Interior Spaces is a seemingly simple concept for an exhibition, but there is more here than meets the eye. In the case of a circa 1901 self portrait of Picasso in his studio, the interior of the studio is the set for a drama. As a nude woman, presumably a model, dresses in the background, Picasso is on a couch with a troubled lady friend, as though he's explaining the presence of the other woman. Drama indeed...
A Nice period Matisse lithograph shows a sinuous reclining nude on a couch in a room festooned with pattern: the walls, the floor and the couch itself. Even the bilateral symmetry of the model's anatomy becomes a pattern of sorts. We see the model, we see the couch, and aided by a bit of perspective we assume the space within which they exist - a space that isn't empty but filled with curvilinear, orientalist patterns that curl like wisps of incense, blurring the distinction between the boundaries of the room and the atmosphere within it.

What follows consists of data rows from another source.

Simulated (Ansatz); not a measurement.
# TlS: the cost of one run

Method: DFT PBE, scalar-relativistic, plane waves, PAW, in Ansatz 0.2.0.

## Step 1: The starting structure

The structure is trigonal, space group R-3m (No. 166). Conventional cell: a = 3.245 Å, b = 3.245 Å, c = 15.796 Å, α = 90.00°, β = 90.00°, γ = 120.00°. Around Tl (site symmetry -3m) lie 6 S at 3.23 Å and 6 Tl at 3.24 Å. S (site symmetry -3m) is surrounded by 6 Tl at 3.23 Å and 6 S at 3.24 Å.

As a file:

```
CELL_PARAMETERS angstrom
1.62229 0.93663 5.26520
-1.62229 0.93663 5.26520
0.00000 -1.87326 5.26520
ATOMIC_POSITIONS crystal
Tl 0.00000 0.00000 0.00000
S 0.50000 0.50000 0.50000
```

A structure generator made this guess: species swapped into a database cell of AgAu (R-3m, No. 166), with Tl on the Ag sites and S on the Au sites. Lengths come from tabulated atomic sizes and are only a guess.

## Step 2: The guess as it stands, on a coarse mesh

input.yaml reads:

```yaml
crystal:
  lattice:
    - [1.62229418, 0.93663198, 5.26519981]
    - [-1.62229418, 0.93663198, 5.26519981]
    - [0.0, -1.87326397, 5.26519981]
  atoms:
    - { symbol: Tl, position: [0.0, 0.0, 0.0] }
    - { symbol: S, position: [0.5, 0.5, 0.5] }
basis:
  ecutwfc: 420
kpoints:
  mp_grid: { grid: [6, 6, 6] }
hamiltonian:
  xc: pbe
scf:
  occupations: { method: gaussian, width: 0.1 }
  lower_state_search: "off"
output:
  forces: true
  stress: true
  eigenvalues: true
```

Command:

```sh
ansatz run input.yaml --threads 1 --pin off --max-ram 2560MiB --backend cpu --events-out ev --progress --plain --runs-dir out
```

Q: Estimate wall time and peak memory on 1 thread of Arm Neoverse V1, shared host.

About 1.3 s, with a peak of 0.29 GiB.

Miró, with his typically humorous and mischievous brand of surrealism, provides a lithograph entitled Interieur et Nuit (Interior and Night), printed on a piece of patterned wallpaper. He gives us the moon, stars and sundry planetoids set against a black sky at the top of the image, a white sky in the middle and a patterned wallpaper sky at the bottom. Miró has literally turned an interior space (represented by the wallpaper) inside out.
A seemingly more conventional interior can be seen in David Hockney's work, Walking Past Two Chairs. This is a still life viewed with a wide angle lens; it takes in not only an object on a table, in this case a vase of flowers, but also the spatial context within which the object is shown. The frame for this work was designed by Hockney as an integral part of the piece. Its asymmetrical geometry enhances the perceived depth of the composition. This asymmetrical frame is unusually clever, but this isn't the kicker. One of the two chairs is set in the lower right corner of the image and three of its legs are painted on the frame, outside the picture proper, thereby entering into the viewer's space -the interior space within which the work is displayed. There are many other brilliant treatments of Interior Spaces in this show, and all are much more than mere renderings.